The first thing everybody tells cub newspaper reporters when they parachute into town is to read Common Ground, Anthony Lukas’s 1985 Pulitzer Prize–winning book about the busing crisis in Boston. During a major education speech on Tuesday, when he spoke in favor of busing, Republican gubernatorial hopeful Mitt Romney didn’t say whether he had read Lukas’s book — but it certainly sounded as if he hadn’t.

Here’s the background. Last Sunday on WLVI’s Keller at Large, Romney gave a qualified statement in favor of busing. He also declared his support for integration-oriented busing as part of his education plan — thus unnecessarily delving into one of the most divisive local issues of the last quarter-century.
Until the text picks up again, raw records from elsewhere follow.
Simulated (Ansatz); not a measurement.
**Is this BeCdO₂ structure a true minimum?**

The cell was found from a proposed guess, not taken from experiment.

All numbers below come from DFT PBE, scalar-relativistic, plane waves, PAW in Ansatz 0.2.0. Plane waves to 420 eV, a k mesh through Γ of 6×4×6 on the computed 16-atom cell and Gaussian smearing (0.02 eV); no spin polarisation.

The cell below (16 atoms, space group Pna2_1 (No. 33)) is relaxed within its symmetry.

Romney’s comments on busing raised the question of what he thinks about the 1974 federal-court decision to bus African-American children from Boston’s predominantly black neighborhoods to attend school with white children in the city’s predominantly white neighborhoods. Now that he’s advocating busing to foster racial integration — a position that is opposed today even by most liberals, who prefer school integration on the basis of class, an experiment under way in Cambridge and Raleigh, North Carolina — might the candidate be willing to share his opinions on this tumultuous period of Boston’s history?

"Probably not," said Romney. "I’m not going to go back into the whole history of busing. I’m not going to try and argue with the courts in that regard." Asked point-blank whether he considers the experience of busing a good or bad thing for the city, Romney answered, "It is what it is," adding, "I have not done an analysis of what has been the impact of busing."

So why does he favor busing for racial integration if he can’t say whether or not it’s done any good? Romney’s answers suggest that he should spend more time on his education plan. At the least, his comments reflect basic ignorance of what remains a painful issue for many state voters.